After nearly 3,500 grueling miles of two-lane blacktop—from Portland, Maine, to Portland, Oregon—the 2019 Motorcycle Cannonball Endurance Run is over. Out of the dozens of pre-1929 iron—Indians, Harleys, Nortons, even a Ner-a-Car!—that took part in this year's run, one bike stood tall above the rest. That bike was a 1914 Harley-Davidson single run by Dean Bordigioni and Team Vino.

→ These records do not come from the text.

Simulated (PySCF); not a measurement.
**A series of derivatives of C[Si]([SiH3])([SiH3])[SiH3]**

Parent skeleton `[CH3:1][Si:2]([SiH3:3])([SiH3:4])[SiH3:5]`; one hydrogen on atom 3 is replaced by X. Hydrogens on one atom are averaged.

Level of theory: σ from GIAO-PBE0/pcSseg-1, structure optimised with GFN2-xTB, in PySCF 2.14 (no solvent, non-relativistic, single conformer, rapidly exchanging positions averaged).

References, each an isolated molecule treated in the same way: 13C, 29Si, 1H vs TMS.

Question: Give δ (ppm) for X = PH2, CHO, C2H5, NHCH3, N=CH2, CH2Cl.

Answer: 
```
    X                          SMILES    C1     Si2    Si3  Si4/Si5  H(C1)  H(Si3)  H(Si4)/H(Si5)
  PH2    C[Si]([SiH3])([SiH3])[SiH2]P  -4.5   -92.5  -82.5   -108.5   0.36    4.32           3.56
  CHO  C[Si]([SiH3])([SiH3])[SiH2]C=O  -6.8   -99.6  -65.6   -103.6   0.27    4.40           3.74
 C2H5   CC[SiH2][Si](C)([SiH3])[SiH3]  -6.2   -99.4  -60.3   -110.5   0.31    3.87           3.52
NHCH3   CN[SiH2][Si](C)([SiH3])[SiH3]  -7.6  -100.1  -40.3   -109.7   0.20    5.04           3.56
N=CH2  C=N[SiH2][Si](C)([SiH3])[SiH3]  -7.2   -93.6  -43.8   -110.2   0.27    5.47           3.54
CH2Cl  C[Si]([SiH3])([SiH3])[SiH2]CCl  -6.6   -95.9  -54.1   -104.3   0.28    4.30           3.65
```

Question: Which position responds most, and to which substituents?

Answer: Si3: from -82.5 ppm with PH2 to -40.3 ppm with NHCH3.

Bordigioni, who owns and operates a winery in California, ran the entire run through all sorts of weather, up and down mountains and across prairies, on a single-cylinder, ten-horsepower bike with a single-speed transmission and a 44 mile-per-hour top speed with a stiff tailwind. I can't even imagine, and neither can my lower back. He was backed up by the rest of Team Vino—brother Tom, Bruce Cooper, Crew Chief Kurt Campbell, and mechanics Robert "Big Swede" Gustavvson and Chrystiano Miranda—who followed along in a big Ram pickup hauling a bike trailer full of tools.
Every night Team Vino would wrench on the old Harley and drink wine to prepare for the next day's riding. Their persistence paid off, too, as Bordgiondi and the Little Harley that Could rolled across the finish line just outside of Portland.
"We're kind of a band of brothers," Campbell told the Capital Journal. "If something fails, you fix it, on the spot or bring it back and work on it until it's ready, whatever the cost, it's ready by 8 o'clock the next morning. It was 17 states in 17 days, and we got 100 percent of the miles."
There's no cash prize for the Cannonball, you do it for the fun and the challenge, to show off your bike and to say that you did it. Bordigioni did get a nice bronze statue out of it at the after-race banquet, but the real prize is the bragging rights.
So, what's next for Team Vino's stout little Harley?
Campbell told the Journal that the bike will be put on display at Bordigioni's winery. "Retired and put out to stud," he joked. Sounds like the little bike earned it.